Towards Giving Up 'Activist Paradise': Strictening Shareholder Proposals and Revising Corporate Law
Japan is moving to tighten regulations on shareholder proposals to encourage constructive dialogue between companies and shareholders amidst a rise in activist shareholder influence.
The Legislative Council of Japan has released a draft proposal to modify the Company Law, introducing stricter conditions for shareholder proposals at corporate general meetings. This move aims to address the increasing presence of activist shareholders and foster better communication between companies and their shareholders. The Ministry of Justice intends to finalize the legal amendment by 2026, after undergoing a public comment period. Currently, the law allows shareholders holding either 1% of voting rights or 300 voting rights for more than six months to submit proposals, but there are discussions to eliminate the 300 voting rights condition or to raise it significantly.
The rationale for tightening shareholder proposal rights stems from a significant rise in shareholder activism, as evidenced by a report from Sumitomo Mitsui Trust Bank, which noted a record high of 399 proposals from 114 companies during last year's annual shareholder meetings. Companies have been increasingly responding to these pressures with substantial buyback initiatives, leading to criticisms of a prevailing 'shareholder preference' that overlooks employees, customers, and business partners. Critics argue that the current system is highly skewed towards shareholder interests, prompting the Ministry of Justice to reconsider the outdated thresholds set nearly 50 years ago for the sake of more equitable access.

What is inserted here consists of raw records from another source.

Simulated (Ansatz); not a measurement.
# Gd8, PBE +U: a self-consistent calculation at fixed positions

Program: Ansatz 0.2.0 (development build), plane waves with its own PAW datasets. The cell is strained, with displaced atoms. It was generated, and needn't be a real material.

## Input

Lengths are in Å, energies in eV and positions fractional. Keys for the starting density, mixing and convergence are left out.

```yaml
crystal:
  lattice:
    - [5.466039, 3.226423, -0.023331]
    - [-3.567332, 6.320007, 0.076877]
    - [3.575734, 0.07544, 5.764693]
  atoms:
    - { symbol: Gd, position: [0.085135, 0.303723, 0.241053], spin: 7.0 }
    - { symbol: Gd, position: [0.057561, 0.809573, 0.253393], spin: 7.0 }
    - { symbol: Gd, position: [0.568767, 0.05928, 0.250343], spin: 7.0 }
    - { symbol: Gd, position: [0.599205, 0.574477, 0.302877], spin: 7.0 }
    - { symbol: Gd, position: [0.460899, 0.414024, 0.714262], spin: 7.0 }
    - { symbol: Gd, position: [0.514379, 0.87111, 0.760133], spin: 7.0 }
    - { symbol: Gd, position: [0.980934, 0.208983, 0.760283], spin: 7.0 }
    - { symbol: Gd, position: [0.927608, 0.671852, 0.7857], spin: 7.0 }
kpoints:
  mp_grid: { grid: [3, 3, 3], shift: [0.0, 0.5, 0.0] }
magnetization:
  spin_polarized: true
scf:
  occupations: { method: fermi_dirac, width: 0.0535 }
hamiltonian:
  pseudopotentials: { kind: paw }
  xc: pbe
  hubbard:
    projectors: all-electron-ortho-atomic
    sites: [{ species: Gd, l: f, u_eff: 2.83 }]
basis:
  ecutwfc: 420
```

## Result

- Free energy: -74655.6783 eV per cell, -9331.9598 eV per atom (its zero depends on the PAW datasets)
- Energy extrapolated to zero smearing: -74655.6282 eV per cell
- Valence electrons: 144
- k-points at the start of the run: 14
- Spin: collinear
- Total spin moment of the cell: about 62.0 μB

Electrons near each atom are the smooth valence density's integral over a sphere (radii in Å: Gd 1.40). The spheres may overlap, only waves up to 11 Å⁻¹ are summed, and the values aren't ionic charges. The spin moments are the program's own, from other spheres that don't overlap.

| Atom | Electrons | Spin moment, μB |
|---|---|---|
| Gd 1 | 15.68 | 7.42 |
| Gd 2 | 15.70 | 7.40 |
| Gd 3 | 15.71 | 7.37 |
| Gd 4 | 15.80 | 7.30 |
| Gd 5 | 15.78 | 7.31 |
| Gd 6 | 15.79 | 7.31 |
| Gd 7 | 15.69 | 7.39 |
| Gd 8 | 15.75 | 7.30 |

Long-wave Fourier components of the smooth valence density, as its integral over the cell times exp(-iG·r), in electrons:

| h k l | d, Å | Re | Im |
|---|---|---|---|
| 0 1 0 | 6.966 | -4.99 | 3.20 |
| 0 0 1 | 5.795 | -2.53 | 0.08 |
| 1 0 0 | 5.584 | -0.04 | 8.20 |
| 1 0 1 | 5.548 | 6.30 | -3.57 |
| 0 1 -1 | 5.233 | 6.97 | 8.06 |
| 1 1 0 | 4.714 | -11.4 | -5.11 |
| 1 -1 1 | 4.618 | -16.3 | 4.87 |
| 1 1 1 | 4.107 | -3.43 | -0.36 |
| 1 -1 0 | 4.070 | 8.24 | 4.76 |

Additionally, the proposal aims to deter so-called 'wolf pack' tactics often employed by activist shareholders, which are strategies designed to unite smaller shareholders to push for significant corporate changes. By adjusting the shareholder proposal parameters, the government hopes to ensure that discussions at corporate meetings remain constructive rather than confrontational, thereby maintaining a balance between shareholder rights and the operational integrity of companies. This initiative indicates a notable shift in Japan's corporate governance landscape, emphasizing the importance of a more collaborative approach between investors and corporate management.